Waiting For The Call: Camier, Lowes, Van der Mark, Davies, Jones, Laverty On Replacement Rides In MotoGP

With Pol Espargaro ruled out of this weekend's British Grand Prix, Loris Baz will fill the void at KTM. With replacement riders once again in the MotoGP news, how does it feel to jump onto a MotoGP bike?

“It was like I'd never ridden a motorbike before,” is Leon Camier’s review on his MotoGP debut when he deputized for Nicky Hayden in 2014. With such a steep learning curve, what can you gain by jumping on a MotoGP bike for one weekend? It's a hiding to nothing according to many, but as Camier attests, world class riders can get up to speed quickly.

“It's tough mentally and it was draining to try to learn so much in such a short space of time. Understanding the tires was the biggest thing to learn because the brakes are quite normal; they stop the bike when you pull the lever! The tires take time to get the most out of them. You'll figure out how to get the most from them for one lap pretty quickly, but understanding them for a race takes longer.”

Have you got enough time?

Time is something that a replacement rider rarely has. You may only have one opportunity to shine and you may never get the chance to race in MotoGP again – no matter how many points you score. If you're on the outside looking in, talent isn't enough to guarantee teams will pay attention to you and sometimes you just have to jump in the deep end.

Opportunities for riders outside the Grand Prix paddock aren't to be sniffed at, and this weekend will see Loris Baz become the latest rider to jump back into the fire. The Frenchman - a veteran of 49 MotoGP starts - will replace Pol Espargaro at KTM. Having experience both with the class and Michelin tires will give Baz a clear advantage over a handful of riders who have deputized in recent years.

Alex Lowes is another rider to have been given the opportunity: “I had a test at Brno, but it was only a few laps as a thank you gift for winning the Suzuka 8 Hours in 2016. I didn’t learn a lot from the test, because at the time I didn’t know I would be racing the bike a month later. I was just trying to enjoy the moment of riding a MotoGP bike rather than trying to learn about the bike. When I arrived at Silverstone I felt like I was going in blind. FP4 and QP were wet, so I probably went into the race as the rider with least amount of dry time on a GP bike before their premier class debut! I was happy to come away with some points and being 40 seconds from the win was, I thought, a good effort.
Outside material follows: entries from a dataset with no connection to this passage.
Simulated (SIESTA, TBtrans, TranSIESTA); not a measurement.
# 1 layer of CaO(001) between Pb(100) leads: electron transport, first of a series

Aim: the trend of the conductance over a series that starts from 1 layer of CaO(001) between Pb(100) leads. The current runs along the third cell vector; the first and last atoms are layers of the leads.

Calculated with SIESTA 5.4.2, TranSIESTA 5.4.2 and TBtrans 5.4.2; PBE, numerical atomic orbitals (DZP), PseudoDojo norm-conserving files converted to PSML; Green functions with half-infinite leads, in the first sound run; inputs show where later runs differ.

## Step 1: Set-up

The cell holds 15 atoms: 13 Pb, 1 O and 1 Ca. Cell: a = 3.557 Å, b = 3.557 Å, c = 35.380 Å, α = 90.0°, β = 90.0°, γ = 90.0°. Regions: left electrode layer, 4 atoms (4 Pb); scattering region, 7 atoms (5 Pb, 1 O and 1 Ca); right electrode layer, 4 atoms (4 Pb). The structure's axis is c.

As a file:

“The hardest thing for me was to understand and adapt to the front tire, because it was a tough time to ride those tires. It was cold at Silverstone and 2016 it was the first year of Michelin tires, we saw a lot of front end crashes that year. With a MotoGP bike, the power isn't much of an issue to get used to but the gearbox was fantastic. It didn’t take any adjusting, just the way the bike shifted was awesome, I remember that being one of the first things that made me think, 'wow!' The electronics were great and everything on the bike just felt that little bit better, which obviously it should.”

Timing is everything

For Lowes it felt like an opportunity that came at the wrong time. The Englishman was recovering from injury at the time and struggling in WorldSBK. It wasn't ideal timing, but an opportunity he knew he had to take. Finishing in the points in a difficult weekend was as good as could be expected, but what about riders that exceed expectations?

It was a lot easier for Chaz Davies than most to exceed expectations. The Welshman's MotoGP debut started with the d'Antin Ducati squad running up and down the Laguna Seca paddock searching for a rider. With regular rider Alex Hoffman having crashed in Free Practice 1, the team were trying to find a seat filler, and former Grand Prix rider Davies was one of the few available riders at such short notice.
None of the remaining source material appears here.